Fool-proof method to Differentiate between Permutation & Combination Questions

Highlights of the previous article

In the previous article, we discussed:
• When to add and multiply by the keyword approach in Permutation and combination question.
• How to solve the permutation and combination question when keywords are not present.

You can read the previous article here: Learn when to “Add” and “Multiply” in Permutation & Combination questions

With the basic understanding of AND-OR keywords, let us dive into the advanced concept of- combination and permutation. Then we will apply the learnings to solve few GMAT-like questions.

Agenda of the article

• How to figure out when to apply combination and when to apply permutation.
• Keyword approach to identify the combination or permutation type of questions.
• How to visualize a permutation and combination question if keywords are not given.

We will also provide few GMAT like practice questions to test the understanding.

A general case

In most of the p and c questions, we arrive at a point where we need to select or arrange a few things and many students fall prey to the same mistake of applying selection in place of arrangement and vice-versa.

To clarify this confusion, let us understand two simple cases:
1. From 3 players, A, B, and C, how many doubles team can be formed?
2. From 3 letters, A, B, and C, how many 2-digit words can be formed?

Do both the examples looks same to you???

Well, the examples are not same.

• In example 1, the team (A B) is same as the team (B A).
• While, in example 2, the word AB is not same as word BA.
o Thus, in the first case, arrangement of the “team members” does not affect the team composition. But, in the second case, the arrangement of the letters can give us two different words.

This simple example clearly shows that the understanding of combination and permutation can help to decide when arrangement matters and when selection matters.

Combination

Let us understand the concept of combination by solving example 1- “From 3 players, A, B, and C, how many doubles team can be formed?

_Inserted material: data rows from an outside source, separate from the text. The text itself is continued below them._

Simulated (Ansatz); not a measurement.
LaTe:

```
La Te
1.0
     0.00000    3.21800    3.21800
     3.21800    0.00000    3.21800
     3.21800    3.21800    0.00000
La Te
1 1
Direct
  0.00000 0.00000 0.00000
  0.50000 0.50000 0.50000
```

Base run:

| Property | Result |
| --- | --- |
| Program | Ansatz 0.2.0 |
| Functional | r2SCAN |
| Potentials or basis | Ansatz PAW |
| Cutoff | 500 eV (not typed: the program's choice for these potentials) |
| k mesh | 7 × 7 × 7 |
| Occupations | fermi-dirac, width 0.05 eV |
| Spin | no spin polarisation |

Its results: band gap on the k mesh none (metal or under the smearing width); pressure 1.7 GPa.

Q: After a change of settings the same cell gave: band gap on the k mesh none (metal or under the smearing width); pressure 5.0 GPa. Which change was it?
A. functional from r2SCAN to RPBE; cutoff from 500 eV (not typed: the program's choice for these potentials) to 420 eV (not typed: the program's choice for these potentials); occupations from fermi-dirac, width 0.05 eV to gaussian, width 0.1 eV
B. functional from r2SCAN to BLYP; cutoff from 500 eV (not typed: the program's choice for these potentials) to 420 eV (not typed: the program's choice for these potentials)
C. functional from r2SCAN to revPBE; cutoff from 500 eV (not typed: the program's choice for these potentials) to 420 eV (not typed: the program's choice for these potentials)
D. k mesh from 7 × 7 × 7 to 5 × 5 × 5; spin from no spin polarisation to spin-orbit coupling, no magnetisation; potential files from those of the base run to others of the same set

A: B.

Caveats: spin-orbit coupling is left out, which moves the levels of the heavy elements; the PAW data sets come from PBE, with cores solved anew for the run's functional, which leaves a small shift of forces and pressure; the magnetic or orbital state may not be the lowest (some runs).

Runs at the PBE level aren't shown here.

From 3 players A, B, and C, the teams of 2-players can be:
• Team AB
• Team AC
• Team BC

Thus, we can have only 3 doubles teams from 3 players.

Now, instead of solving this manually, let us apply the keyword approach to solve this question.

Keyword approach

Let us list all the cases in which a doubles team can be formed.
• Select A and select B
• Select A and select C
• Select B and select C

Can you notice the keyword- “SELECT”, in all the cases??

In all the above cases, the selection of 2 players is same as the combination of 2 players only.
Therefore, we can infer that the keyword select is used for a combination question.

Now, per our understanding, the formula to select ‘r’ things from ‘n’ things, is $$^nC_r$$, which is equal to $$\frac{n!}{[(n-r)!* r!]}$$.

Thus, going by the above formula, we can conclude that the number of ways to select 2 players from 3 players is $$^3C_2$$= $$\frac{3!}{[(3-2)! * 2!]}$$ = 3 ways.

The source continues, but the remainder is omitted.